ROANOKE TIMES

                         Roanoke Times
                 Copyright (c) 1995, Landmark Communications, Inc.

DATE: WEDNESDAY, May 17, 1995                   TAG: 9505170059
SECTION: VIRGINIA                    PAGE: C-3   EDITION: METRO 
SOURCE: Associated Press
DATELINE: RICHMOND                                LENGTH: Medium


DEMOCRATS FEAR POLITICAL MOTIVES IN WORKER BUYOUTS

Some Democratic lawmakers say they're worried that the Allen administration's cuts in the state work force could lead to vacancies being filled by friends of the governor and other Republican leaders.

Administration officials say that will not happen.

The administration recently offered buyouts or early retirement packages to 5,500 state employees in the largest-ever exodus of state workers. That is almost 5 percent of Virginia's public work force.

Del. Marian Van Landingham, D-Alexandria, a frequent critic of Gov. George Allen, told two Allen aides that the 1991 early-retirement program under Democratic Gov. Douglas Wilder not only failed to save money, but the majority of the positions were refilled.

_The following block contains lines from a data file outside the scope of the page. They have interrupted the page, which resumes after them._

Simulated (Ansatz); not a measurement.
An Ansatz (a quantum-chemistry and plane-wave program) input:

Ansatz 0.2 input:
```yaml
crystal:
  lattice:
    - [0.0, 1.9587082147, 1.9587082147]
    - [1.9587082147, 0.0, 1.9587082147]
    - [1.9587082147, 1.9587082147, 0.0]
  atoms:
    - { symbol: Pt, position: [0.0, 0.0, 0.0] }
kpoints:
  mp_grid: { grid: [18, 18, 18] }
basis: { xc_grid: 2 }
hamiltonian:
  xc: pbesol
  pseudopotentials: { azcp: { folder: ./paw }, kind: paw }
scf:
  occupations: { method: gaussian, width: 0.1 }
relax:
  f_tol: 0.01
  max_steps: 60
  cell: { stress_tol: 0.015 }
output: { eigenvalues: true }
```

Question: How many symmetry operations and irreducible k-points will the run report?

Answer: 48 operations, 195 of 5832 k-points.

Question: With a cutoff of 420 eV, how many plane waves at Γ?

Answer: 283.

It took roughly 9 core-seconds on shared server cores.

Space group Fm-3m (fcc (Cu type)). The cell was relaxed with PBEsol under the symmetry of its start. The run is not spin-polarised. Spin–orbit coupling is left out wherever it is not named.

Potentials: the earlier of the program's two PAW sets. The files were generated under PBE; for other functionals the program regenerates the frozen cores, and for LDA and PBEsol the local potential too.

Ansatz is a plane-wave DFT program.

Relying on a recent analysis of the Wilder plan by the legislative watchdog commission, Van Landingham suggested Monday at a meeting of the House Appropriations Committee that a politically inspired repeat could cause ``major scandals.''

If the vacancies under the Allen plan are filled by contract workers, she said, Virginia might ``see the politicalization'' of state government.

She demanded - and got - reassurances from the Allen officials that the administration's reduction of government was not a trick to fill agencies with politically connected workers.

``This administration has the highest ethical standards'' in its hiring of temporary and permanent workers, Robert Lauterberg, Allen's budget director, told the committee. Additionally, he said the state's strict bidding process would preclude helping administration friends.

Michael Thomas, the governor's secretary of administration, briefed the committee on the plan, which is to save almost $170 million in fiscal 1997 alone.

In an interview later, Thomas emphasized several substantial differences between the Wilder plan and that initiated by Allen. Among other things, the new plan envisions refilling very few vacant positions outside higher education, and there is a two-year prohibition against rehiring employees who have left.

Despite concerns by some members, the House budget panel has dropped plans to conduct its own analysis of the Allen program.

``There is no need'' for an independent review, said Rebecca L. Covey, the Appropriation Committee's staff director. ``The administration provided information'' that her staff had requested.

On another budget matter, state Finance Secretary Paul Timmreck reported that tax collections from July through April were growing by 6.9 percent over the same period in the previous fiscal year. ``That is 1.9 percent above the official forecast of 5 percent growth,'' he told the panel.

It is likely, he said, that the expected surplus will ``trigger a substantial deposit'' to the state's rainy-day fund. It might reach $76 million, he said, though he offered no assurances.